Neil Heywood had spy links, providing information to MI6, claims Wall Street Journal
Neil Heywood, the British businessman killed in China by Bo Xilai’s wife, had been providing information to the British secret service, the Wall Street Journal newspaper claims.
Neil Heywood had been communicating with an MI6 officer about top politician Bo Xilai for at least a year before he died, the paper said.
The UK Foreign Office said it would not comment “on intelligence matters”.
In April, Foreign Secretary William Hague said Neil Heywood was not a government employee “in any capacity”.
The case is at the heart of China’s biggest political scandal in decades.

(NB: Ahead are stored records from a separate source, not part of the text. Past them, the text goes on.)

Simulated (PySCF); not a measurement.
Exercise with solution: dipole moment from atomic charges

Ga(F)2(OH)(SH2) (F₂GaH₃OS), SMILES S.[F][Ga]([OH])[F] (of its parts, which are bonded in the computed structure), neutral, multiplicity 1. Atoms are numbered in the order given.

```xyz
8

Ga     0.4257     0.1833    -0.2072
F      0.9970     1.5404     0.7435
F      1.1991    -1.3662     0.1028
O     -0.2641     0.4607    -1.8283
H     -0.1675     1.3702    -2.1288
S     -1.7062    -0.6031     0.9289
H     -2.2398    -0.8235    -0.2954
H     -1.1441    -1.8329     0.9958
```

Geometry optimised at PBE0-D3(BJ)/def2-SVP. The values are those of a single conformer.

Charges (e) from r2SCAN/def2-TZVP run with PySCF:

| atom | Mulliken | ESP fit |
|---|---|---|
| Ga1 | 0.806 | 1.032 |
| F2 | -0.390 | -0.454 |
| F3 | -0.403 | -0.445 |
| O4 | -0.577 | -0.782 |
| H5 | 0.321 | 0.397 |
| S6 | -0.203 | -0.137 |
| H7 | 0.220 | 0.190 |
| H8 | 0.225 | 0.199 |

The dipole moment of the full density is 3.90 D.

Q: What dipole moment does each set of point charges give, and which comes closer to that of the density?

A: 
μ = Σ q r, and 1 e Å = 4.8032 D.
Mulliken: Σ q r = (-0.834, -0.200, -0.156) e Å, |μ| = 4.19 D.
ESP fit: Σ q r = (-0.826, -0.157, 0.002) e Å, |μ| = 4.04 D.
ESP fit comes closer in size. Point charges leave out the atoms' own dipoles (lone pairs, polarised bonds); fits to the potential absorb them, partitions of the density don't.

The November 2011 death of Neil Heywood brought down Bo Xilai, the former Communist Party chief of Chongqing and a high-flier who was once tipped for top office.
Bo Xilai’s wife, Gu Kailai, was jailed in August for the murder of Neil Heywood at a Chongqing hotel. His former police chief, Wang Lijun, has also been jailed in connection with the scandal.
Bo Xilai himself was expelled from parliament in September, stripping him of immunity from prosecution. He is accused of abuse of power, bribe-taking and violating party discipline, Chinese state media say, and is expected to go on trial in the future.
Ever since Neil Heywood’s death plunged China into political crisis, there have been claims the Briton may have been a spy.
Citing unnamed friends and British officials, the Wall Street Journal said that while Neil Heywood was not an MI6 employee, he had knowingly passed on information to the organization.
“The Journal investigation, based on interviews with current and former British officials and close friends of the murdered Briton, found that a person Mr. Heywood met in 2009 later acknowledged being an MI6 officer to him,” the Wall Street Journal says in its report.
“Mr. Heywood subsequently met that person regularly in China and continued to provide information on Mr. Bo’s private affairs.”
Neil Heywood’s relatives declined to comment, the paper added.
In a letter to a British MP on 26 April, William Hague addressed speculation over Neil Heywood, even as he said it was “long established government policy neither to confirm nor deny speculation of this sort”.
“However, given the intense interest in this case it is, exceptionally, appropriate… to confirm that Mr. Heywood was not an employee of the British government in any capacity,” he said.
The newspaper, citing unidentified sources, says this was technically true because Neil Heywood was not paid for his information.
But there are new questions about why, if Neil Heywood was known to Britain’s intelligence services, British officials did not press their Chinese counterparts for a thorough investigation as soon as they knew he had died.
Neil Heywood, 41, had lived in China from the early 1990s, where he learned fluent Mandarin.
The nature of his association with Bo Xilai and his wife Gu Kailai is not clear, but he has been described in some reports as a financial middleman. Chinese state media say Gu Kailai killed him over a business deal that went sour.
The case first came to light when police chief Wang Lijun fled to the US consulate in February, reportedly after falling out with Bo Xilai over the Heywood case.
Chinese officials subsequently ordered that an investigation into Neil Heywood’s death be reopened. Police had originally said he died of over-consumption of alcohol.
Five senior police officers in Chongqing have also been jailed, Chinese state media say, for covering up the case.